Reputation: 730
I have written these two algorithms to check a string for duplicate characters (ABBC, AAAC). The first uses the hashset data structure, whilst the second relies purely on iteration.
Algorithm 1
String s = "abcdefghijklmnopqrstuvwxxyz";
public boolean isUnique(String s) {
Set<Character> charSet = new HashSet<Character>();
for(int i=0; i<s.length(); i++) {
if(charSet.contains(s.charAt(i))) {
return false;
}
charSet.add(s.charAt(i));
}
return true;
}
Algorithm 2
String s = "abcdefghijklmnopqrstuvwxxyz";
public boolean isUnique2(String s) {
for(int i=0; i<s.length()-1; i++) {
for(int j = i+1; j<s.length(); j++) {
if(s.charAt(i) == s.charAt(j)) {
return false;
}
}
}
return true;
}
My thoughts are that the first algorithm is O(N), and the second algorithm is O(N^2). When i run execution time tests on my (possibly unreliable) laptop, the average speed for the first algorithm is 2020ns, whilst the second algorithm is 995ns. This goes against my calculation of the algorithms complexity, could anybody advise me?
Upvotes: 0
Views: 136
Reputation: 2257
There is a problem with your test data, for example, if you limit yourself to English language characters (a-z), you are guaranteed to have a duplicate if string length > 26. In the specific example you provided the string "abcdefghijklmnopqrstuvwxxyz"
is sorted and the duplicate element x
is found towards the end. As such iterated array lookup is faster because there is overhead in building the HashSet
as you continue to parse the String.
A better test would be to test this with randomly generated integer sequences of large sizes and with a large max value, e.g. Long.MAX_VALUE
Below is a test that disproves your assertion that array search is faster. Run it a few times and see for yourself. Or you could take averages from 1000 runs, etc:
public class FindDuplicatesTest {
public static final String s = generateRandomString(100000);
private static String generateRandomString(int numChars) {
Random random = new Random();
StringBuilder sb = new StringBuilder();
for (int i = 0; i < numChars; i++) {
int codePoint = random.nextInt(65536);
sb.append(Character.toChars(codePoint));
}
return sb.toString();
}
public boolean isUnique(String s) {
Set<Character> charSet = new HashSet<Character>();
for (int i = 0; i < s.length(); i++) {
if (charSet.contains(s.charAt(i))) {
return false;
}
charSet.add(s.charAt(i));
}
return true;
}
public boolean isUnique2(String s) {
for (int i = 0; i < s.length() - 1; i++) {
for (int j = i + 1; j < s.length(); j++) {
if (s.charAt(i) == s.charAt(j)) {
return false;
}
}
}
return true;
}
public static void main(String[] args) {
FindDuplicatesTest app = new FindDuplicatesTest();
long start = System.nanoTime();
boolean result = app.isUnique(s);
long stop = System.nanoTime();
System.out.println(result);
System.out.println("HashSet Search Time: " + (stop - start));
start = System.nanoTime();
result = app.isUnique2(s);
stop = System.nanoTime();
System.out.println(result);
System.out.println("Array Search Time: " + (stop - start));
}
}
Upvotes: 0
Reputation: 9450
Micro benchmarking that you are doing can give very misleading info about algorithm complexities.
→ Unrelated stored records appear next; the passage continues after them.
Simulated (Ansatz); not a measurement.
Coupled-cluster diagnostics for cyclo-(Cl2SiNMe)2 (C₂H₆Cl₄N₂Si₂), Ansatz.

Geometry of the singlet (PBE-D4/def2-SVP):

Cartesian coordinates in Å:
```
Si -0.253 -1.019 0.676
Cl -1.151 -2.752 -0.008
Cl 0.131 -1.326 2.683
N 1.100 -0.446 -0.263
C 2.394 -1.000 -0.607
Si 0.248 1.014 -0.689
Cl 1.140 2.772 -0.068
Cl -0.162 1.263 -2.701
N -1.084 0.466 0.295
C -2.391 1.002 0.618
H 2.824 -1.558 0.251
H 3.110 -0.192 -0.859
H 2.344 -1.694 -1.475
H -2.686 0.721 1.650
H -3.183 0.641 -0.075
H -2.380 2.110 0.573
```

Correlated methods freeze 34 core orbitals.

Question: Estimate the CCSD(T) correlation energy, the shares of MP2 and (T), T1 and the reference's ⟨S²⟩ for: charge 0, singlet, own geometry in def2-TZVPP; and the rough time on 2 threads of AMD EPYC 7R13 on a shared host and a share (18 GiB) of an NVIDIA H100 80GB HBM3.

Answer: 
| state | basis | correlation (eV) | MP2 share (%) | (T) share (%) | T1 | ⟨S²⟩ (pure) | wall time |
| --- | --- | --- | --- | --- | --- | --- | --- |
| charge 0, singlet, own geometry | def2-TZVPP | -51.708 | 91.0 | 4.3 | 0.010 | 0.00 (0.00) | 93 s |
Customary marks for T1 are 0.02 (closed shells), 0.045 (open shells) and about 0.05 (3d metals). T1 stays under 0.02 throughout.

It's easy to "port" your algorithms to check for duplicates in, say, array of Integers.
Then I recommend testing performance on say, array of 10^7 elements and you will definitely see the difference.
This way you'd be able to confirm your initially correct estimation O(N) for hashset vs O(N^2) for the second "loop" version.
Upvotes: 1
Reputation: 8147
when using O() notation you ignore constants, which means that O(n) == (10^10*n). so while O(n^2)>O(n) is true asymptotically, its not necessarily true for smaller values of n. in your case imagine that maybe resizing the array behind the hashset could be more time consuming than iterating the input.
Upvotes: 2
Reputation: 133
Assuming that the charAt method runs in O(1) time, the first algorithm is O(N) and the second is O(N^2). A linear time algorithm is not supposed to be faster than a quadratic algorithm for all inputs. It will be faster than the quadratic one after a certain N (which could possibly be in the millions).
for example:
void funcA(int n){
for (int i = 0; i < n; i++){
for (int j = 0; j < 10000; j++){
int k = i + j;
}
}
}
void funcB(int n){
for (int i = 0; i < n; i++){
for (int j = 0; j < n; j++){
int k = i + j;
}
}
}
even though funcA is linear and funcB is quadratic, it is easy to see that funcB will be faster than funcA for n < 10000. In your case the hashSet requires time to compute the hash and so may be slower for inputs of a certain size.
Upvotes: 1